Obama Arrives in Berlin for Talks with Merkel
Barack Obama arrived for his first visit as U.S. president to Berlin on Tuesday for talks with German Chancellor Angela Merkel and a major open-air speech at the city's Brandenburg Gate.
Obama arrived at Berlin's Tegel Airport from Northern Ireland where he and Merkel took part in a G8 summit dominated by the bloodshed in Syria and a bid by the European Union and the United States to create the world's biggest free trade area.
The 24-hour visit comes nearly 50 years to the day after John F. Kennedy's "Ich bin ein Berliner" solidarity pledge to the embattled western sectors of the city.
Merkel, the EU's most influential leader as the bloc grapples with a crippling debt crisis, is keen to discuss prospects for the trade pact, the so-called Transatlantic Trade and Investment Partnership.
And the chancellor, facing a general election in September, has vowed to seek answers from the president on revelations of secret U.S. Internet surveillance.
The news this month struck a raw nerve in Germany, where memories of state snooping under the Nazi and communist dictatorships are still alive in the national consciousness.
Activists have registered with police to stage demonstrations on Wednesday, ranging in size from 50 to 500, against the U.S. National Security Agency's practices.
Merkel said in a television interview Monday that U.S. tips had helped Germany foil terror plots, including a 2007 bid to bomb U.S. interests in the country.
But she said she would ask Obama the extent to which Germans' online communications were also being sniffed out.
"We have to be clear -- what is being used, what is not being used," she said.

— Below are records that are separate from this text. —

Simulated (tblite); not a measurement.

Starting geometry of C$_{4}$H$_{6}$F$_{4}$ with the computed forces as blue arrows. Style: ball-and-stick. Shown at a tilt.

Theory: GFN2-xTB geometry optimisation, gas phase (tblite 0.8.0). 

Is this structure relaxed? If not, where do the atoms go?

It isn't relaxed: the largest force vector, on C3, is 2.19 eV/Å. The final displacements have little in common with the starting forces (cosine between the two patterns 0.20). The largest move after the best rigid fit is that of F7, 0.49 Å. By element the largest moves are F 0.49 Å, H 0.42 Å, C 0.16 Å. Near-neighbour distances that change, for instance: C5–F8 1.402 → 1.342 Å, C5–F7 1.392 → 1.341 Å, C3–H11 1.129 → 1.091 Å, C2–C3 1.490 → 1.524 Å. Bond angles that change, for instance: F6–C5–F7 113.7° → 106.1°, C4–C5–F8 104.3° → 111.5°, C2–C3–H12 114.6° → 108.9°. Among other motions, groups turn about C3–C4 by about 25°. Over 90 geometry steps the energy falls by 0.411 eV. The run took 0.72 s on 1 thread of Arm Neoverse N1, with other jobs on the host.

The visit, on which Obama is accompanied by his wife Michelle and two daughters, will also feature a set-piece speech to 6,000 invited guests in front of the Brandenburg Gate, the symbol of German unity.
Obama was making his third visit to Germany, Europe's top economy, since taking office in 2009 but his first to the reunited capital since a triumphant visit as a candidate.
During that 2008 stopover, he drew a rapturous reception from a crowd of 200,000 with a pledge for a new chapter in transatlantic relations.